But I do not understand why Quicken makes this association. I simply was making loan payments to two separate loans. One is not the interests of the other.
anno2.png
Chris_QPW
Now my next question is given that transaction, how did you ever reconcile your account for all these months where you say you paid $24.59, but in the register you have a transaction amount of $91.07?
Frankly I have no idea of how that payment/split got there, unless the loan was setup with some percentage of interest and then at a later time the loan details were adjusted to zero percent interest.
mrkp89
>
@Chris_QPW
said:
> Now my next question is given that transaction, how did you ever reconcile your account for all these months where you say you paid $24.59, but in the register you have a transaction amount of $91.07?
I can reconcile it no problem because I have two loans set up. For one, the payment is $24.49 monthly while the other is $66.48 monthly. See attached.
You can see that for this loan, Quicken somehow interpreted the other loan payment as interests for this loan.
Those loans were set up with my American Express credit card. They called it PlanIt plans where you do not pay for the loans individually but as one lump sum payment monthly, like a credit card payment.
I wanted to set them up as loans this way to make sure I can track their progress clearly.
>
@Chris_QPW
said:
> Frankly I have no idea of how that payment/split got there, unless the loan was setup with some percentage of interest and then at a later time the loan details were adjusted to zero percent interest.
Sounds like a software bug to me.
anno3.png
Chris_QPW
Oh, I see now, it is sort of combining the two in that summary table.
I didn't understand that before.
Well I think you have done something that the developers would have never anticipated. As in you are using one payment to pay two loans.
Chris_QPW
P.S. And on top of that neither has an interest payment category.
Normally paying a transaction paying a loan would look something like this:
[Loan]
Interest Category
So it looks like the table/report is taking your second "non interest" transfer as being the "interest category".
mrkp89
>
@Chris_QPW
said:
> P.S. And on top of that neither has an interest payment category.
>
> Normally paying a transaction paying a loan would look something like this:
> [Loan]
> Interest Category
>
> So it looks like the table/report is taking your second "non interest" transfer as being the "interest category".
Thank you, your explanation makes sense.
>
@Chris_QPW
said:
> Well I think you have done something that the developers would have never anticipated. As in you are using one payment to pay two loans.
I hope this discussion makes it to the developers so they can address it in the next update. These zero interests loans are pretty common and it is not unusual to have several with one credit card company, like I do.
Chris_QPW
I don't think it is the fact that it is a zero interest loan that is causing this. It is the fact that you have used one transaction to pay both loans. If they were separate transactions it would probably work right.

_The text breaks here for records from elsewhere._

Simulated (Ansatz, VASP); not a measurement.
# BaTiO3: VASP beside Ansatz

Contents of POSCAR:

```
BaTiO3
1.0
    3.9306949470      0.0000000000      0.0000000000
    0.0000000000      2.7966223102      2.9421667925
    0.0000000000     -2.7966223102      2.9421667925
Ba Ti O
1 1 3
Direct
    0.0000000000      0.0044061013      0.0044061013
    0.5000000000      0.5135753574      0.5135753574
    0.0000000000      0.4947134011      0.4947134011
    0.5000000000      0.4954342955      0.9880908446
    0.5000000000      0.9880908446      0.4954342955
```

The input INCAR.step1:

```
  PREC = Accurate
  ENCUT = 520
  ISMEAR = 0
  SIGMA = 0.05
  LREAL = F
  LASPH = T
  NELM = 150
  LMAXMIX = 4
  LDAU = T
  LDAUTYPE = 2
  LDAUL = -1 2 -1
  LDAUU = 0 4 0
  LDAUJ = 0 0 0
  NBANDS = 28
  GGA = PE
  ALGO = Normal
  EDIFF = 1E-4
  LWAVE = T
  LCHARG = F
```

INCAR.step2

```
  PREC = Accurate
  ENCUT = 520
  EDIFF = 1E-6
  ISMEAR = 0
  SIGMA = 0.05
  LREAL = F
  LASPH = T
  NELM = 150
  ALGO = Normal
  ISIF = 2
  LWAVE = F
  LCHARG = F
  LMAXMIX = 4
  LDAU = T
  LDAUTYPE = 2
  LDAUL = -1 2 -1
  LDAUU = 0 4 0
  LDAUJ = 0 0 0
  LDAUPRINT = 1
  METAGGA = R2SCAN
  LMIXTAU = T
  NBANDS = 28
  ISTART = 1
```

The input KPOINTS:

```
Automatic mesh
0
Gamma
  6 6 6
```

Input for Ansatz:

And given that the combinations would be unlimited if they tried to support this I doubt they ever will.
Chris_QPW
I wanted to mention that best way to do this would be to use a separate account.
As in setup a reminder for a transfer from the checking account for the amount of both of these loans to an "cash account". This is the one you will match to during the checking account download. And then in each loan account you use the cash account as the funding account each in their own separate reminder/transaction for the transfer to that loan account.